As lawmakers in the Senate begin to weaken or reduce some recommended changes from the commission, advocates fear the House bill could jeopardize the one pillar of the recommendations that remains wholly intact.
For now, passage into law seems less than likely. Gov. Chris Sununu has strongly disagreed with the standalone bill and said he would veto it.Though Sununu does not have a line-item veto option over the budget, his opposition makes its inclusion in the final budget in June a dim prospect.
Still, McKim says it’s firmly on his radar.
“It has major ramifications for any training done that is trying to raise awareness of the discrimination that is happening,” McKim said. “That understanding is the route to us becoming a less divisive society.”
Since the release of the report, police departments have taken independent steps to change their training practices and policies, particularly around the use of chokeholds, the restraining method that prosecutors say caused Floyd’s death by asphyxiation.
And for its part, the Police Standards and Training Council, the agency that trains all state police, local police, and corrections officers in the state, has already moved toward adapting new training to account for racial bias, spurred by an executive order issued by the governor in October.
New Hampshire lawmakers have approved those measures. One of the law enforcement-reform bills that passed during the legislative session in the aftermath of Floyd’s death was House Bill 1645, which banned the use of chokeholds outright, with certain exceptions. This year, state senators have unanimously endorsed a separate bill to codify the new training standards by the Police Standards and Training Council into law.
“It’s consistent with what is happening through rulemaking, but puts it in statute,” said Sen. Becky Whitley, a Concord Democrat who has pressed for police reform.
But when it comes to the transparency measures, not all have been as heartily endorsed.
“When you start peeling back layers of transparency and start trying to instill accountability, that’s where it seems that we’re having a lot of pushback,” Lascaze said.
Both the House and Senate have approved legislation to make police disciplinary hearings open to the public under the state’s right-to-know law, with some exceptions made for confidential information.
But one critical item – releasing the names of officers on the Laurie List – has seen no legislative action. New Hampshire’s exculpatory evidence schedule, known colloquially as the “Laurie List,” contains around 250 officers whom the Attorney General’s Office deems to have credibility issues due to “founded” incidents on the job.
The offenses range from excessive force to falsifying evidence. But since the creation of the list, the names remain redacted.

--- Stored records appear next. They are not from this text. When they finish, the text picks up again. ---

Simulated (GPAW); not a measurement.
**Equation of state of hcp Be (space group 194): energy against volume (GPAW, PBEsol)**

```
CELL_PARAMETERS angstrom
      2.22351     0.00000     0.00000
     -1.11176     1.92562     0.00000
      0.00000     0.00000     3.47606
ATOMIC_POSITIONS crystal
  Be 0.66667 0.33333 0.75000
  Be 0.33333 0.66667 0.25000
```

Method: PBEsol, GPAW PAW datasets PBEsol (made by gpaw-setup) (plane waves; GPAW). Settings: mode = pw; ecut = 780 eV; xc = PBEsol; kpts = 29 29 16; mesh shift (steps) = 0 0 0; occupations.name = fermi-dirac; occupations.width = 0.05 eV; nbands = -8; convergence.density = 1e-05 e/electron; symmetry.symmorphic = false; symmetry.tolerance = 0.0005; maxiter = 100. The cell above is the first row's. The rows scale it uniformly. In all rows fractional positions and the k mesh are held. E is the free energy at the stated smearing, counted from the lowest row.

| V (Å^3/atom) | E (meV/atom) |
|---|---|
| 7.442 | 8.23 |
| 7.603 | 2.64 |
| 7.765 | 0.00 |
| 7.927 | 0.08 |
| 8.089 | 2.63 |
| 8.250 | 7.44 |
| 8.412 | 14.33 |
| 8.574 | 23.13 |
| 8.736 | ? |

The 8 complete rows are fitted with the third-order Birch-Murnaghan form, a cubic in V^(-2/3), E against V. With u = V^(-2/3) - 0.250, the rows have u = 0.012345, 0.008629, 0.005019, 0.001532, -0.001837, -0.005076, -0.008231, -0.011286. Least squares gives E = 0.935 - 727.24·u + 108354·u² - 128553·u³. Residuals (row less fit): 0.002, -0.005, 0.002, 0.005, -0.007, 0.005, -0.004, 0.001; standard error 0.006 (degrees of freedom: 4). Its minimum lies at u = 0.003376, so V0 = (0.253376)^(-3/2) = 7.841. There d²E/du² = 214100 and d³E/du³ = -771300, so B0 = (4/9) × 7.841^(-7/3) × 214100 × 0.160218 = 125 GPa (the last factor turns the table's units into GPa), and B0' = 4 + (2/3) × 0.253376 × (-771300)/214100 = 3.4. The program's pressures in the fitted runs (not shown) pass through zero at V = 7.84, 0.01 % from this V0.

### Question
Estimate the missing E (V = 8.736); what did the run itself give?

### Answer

A lawsuit brought by the ACLU and several New Hampshire news outlets to release an unredacted version of the list is currently pending in the New Hampshire Supreme Court. But the commission recommended that the Legislature take action first and mandate that the list be released.
Under the commission’s recommendation, the Attorney General’s Office would notify officers on the list and allow for a six-month confidential appeal process for those who felt they were unfairly included. As long as an appeal wasn’t pending, the public could see the officer’s name.
That suggested bill never made it to the House or Senate floor. A drafting committee made up of representatives of the Attorney General’s Office, law enforcement, the ACLU, and others never put that piece into their recommended legislation, and lawmakers declined to bring it forward on their own
Meanwhile, disagreements over the items that have made it to the Legislature have resulted in party-line divisions.
A splintering Senate
When the primary bill for commission recommendations emerged in January, it carried broad bipartisan support.
Introduced by Bradley, Senate Bill 96 attempts a range of changes, from requiring school districts to publicize the memorandum of understanding they have with their school resource officers – who are employees of the police department – to establishing and financing a fund for providing body cameras.
Among those items: mandatory data collection of race and ethnicity at traffic stops and other police interactions.
But as the session progressed, Republican senators qualified that support and made tweaks to the bill while questioning whether the data collection was necessary.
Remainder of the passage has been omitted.